Eliminate variable in Maple

Question

I tried to search, and found some answers that were sort of relevant. However I could not get it to work.

So, I have two equations $x=f(\xi)$ and $z = g(\xi)$, both being affine, thus invertible.

More precisely the equations are $$ x=\frac{1+\varepsilon}{4(2+\varepsilon)}\left(\xi - 1 - \frac{\varepsilon}{2}\right)t^2 + \frac{1}{2+\varepsilon}\xi (t+1) $$ and $$ z=\frac{1+\varepsilon}{2(2+\varepsilon)}\left(\xi - 1 - \frac{\varepsilon}{2}\right)t + \frac{1}{2+\varepsilon}\xi. $$

Maple:

x = (1+varepsilon)*(xi-1-(1/2)*varepsilon)*t^2/(4*(2+varepsilon))+xi*(t+1)/(2+varepsilon)

z = (1+varepsilon)*(xi-1-(1/2)*varepsilon)*t/(2*(2+varepsilon))+xi/(2+varepsilon).

I would like to eliminate $\xi$ and write $z = h(x)$, where $h$ should be as simplified as possible. This should be possible to do in Maple.

Answer 1

Using straightforward elimination of variables . . .

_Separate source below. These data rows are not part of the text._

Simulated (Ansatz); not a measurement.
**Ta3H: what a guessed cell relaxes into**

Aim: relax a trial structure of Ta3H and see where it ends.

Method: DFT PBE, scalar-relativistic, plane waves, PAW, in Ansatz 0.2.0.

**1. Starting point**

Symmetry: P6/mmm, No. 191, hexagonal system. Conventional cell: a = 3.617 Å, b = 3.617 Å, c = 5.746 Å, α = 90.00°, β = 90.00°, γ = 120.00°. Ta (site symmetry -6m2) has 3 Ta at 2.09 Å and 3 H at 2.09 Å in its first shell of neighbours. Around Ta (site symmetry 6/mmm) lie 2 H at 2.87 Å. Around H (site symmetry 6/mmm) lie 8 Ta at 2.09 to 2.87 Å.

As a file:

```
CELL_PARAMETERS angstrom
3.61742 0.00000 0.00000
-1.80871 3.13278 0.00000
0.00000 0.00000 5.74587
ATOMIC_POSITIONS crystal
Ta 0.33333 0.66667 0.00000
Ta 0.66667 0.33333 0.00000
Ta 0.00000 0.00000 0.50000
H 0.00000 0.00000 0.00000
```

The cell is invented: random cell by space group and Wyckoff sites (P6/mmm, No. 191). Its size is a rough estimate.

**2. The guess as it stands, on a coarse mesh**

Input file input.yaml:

Here's the code in text format . . . restart; eq1:=x=(1+e)/(4*(2+e))*(w-1-e/2)*t^2+(1/(2+e))*(w*(t+1)); eq2:=z=(1+e)/(2*(2+e))*(w-1-e/2)*t+(1/(2+e))*w; solve(eq1,w); subs(w=%,eq2); factor(%);

Answer 2

I can might as well post the code I ended up using, which add constraints to the variables and stays true to the notation in the first post.

assume(varepsilon > 0, t > 0, xi, 'real', x, 'real', z, 'real'); eqn1 := x = (1+varepsilon)*(xi-1-(1/2)*varepsilon)*t^2/(4*(2+varepsilon))+xi*(t+1)/(2+varepsilon); eqn2 := z = (1+varepsilon)*(xi-1-(1/2)*varepsilon)*t/(2*(2+varepsilon))+xi/(2+varepsilon); solve(eqn1, xi); subs(xi = %, eqn2); factor(%);

Answer 3

There is a Maple command for this kind of thing, called eliminate.

[edited: I did not initially understand which variables were to be eliminated. So below it now eliminates both z and w.]

I'll follow quasi's Answer by using w for xi, etc.

Using eliminate here does not require coming up (on your own) with a set of solving steps (such as solving cleverly for w, subsituting, etc).

restart;
eq1:=x=(1+e)/(4*(2+e))*(w-1-e/2)*t^2+(1/(2+e))*(w*(t+1)):
eq2:=z=(1+e)/(2*(2+e))*(w-1-e/2)*t+(1/(2+e))*w:

raw:=eliminate({eq1,eq2},{z,w}):

sol:=eval(z,raw[1]);

                2                      2                    
             e t  - 4 e t x + 2 e t + t  - 4 t x + 2 t - 8 x
    sol := - -----------------------------------------------
                           /   2    2          \            
                         2 \e t  + t  + 4 t + 4/     

That result can be simplified, though you have not been precise about what you mean by it being as simplified as "possible".

z=simplify(sol,size);

                     2                                  
           (-e - 1) t  + ((4 x - 2) e + 4 x - 2) t + 8 x
       z = ---------------------------------------------
                                     2                  
                      8 + (2 e + 2) t  + 8 t            

z=collect(numer(sol),e,factor)
  /collect(denom(sol),e,factor);

           -t (t - 4 x + 2) e - (t + 2) (t - 4 x)
       z = --------------------------------------
                         2            2          
                    2 e t  + 2 (t + 2)           

The result from the eliminate command also returns restrictions remaining (implied) on the other variables (parameters). In the code above that would be raw[2], and for this example that is the empty set, which means that solve({eq1,eq1},{z,w}) would produce the same answer since the remaining variables are free.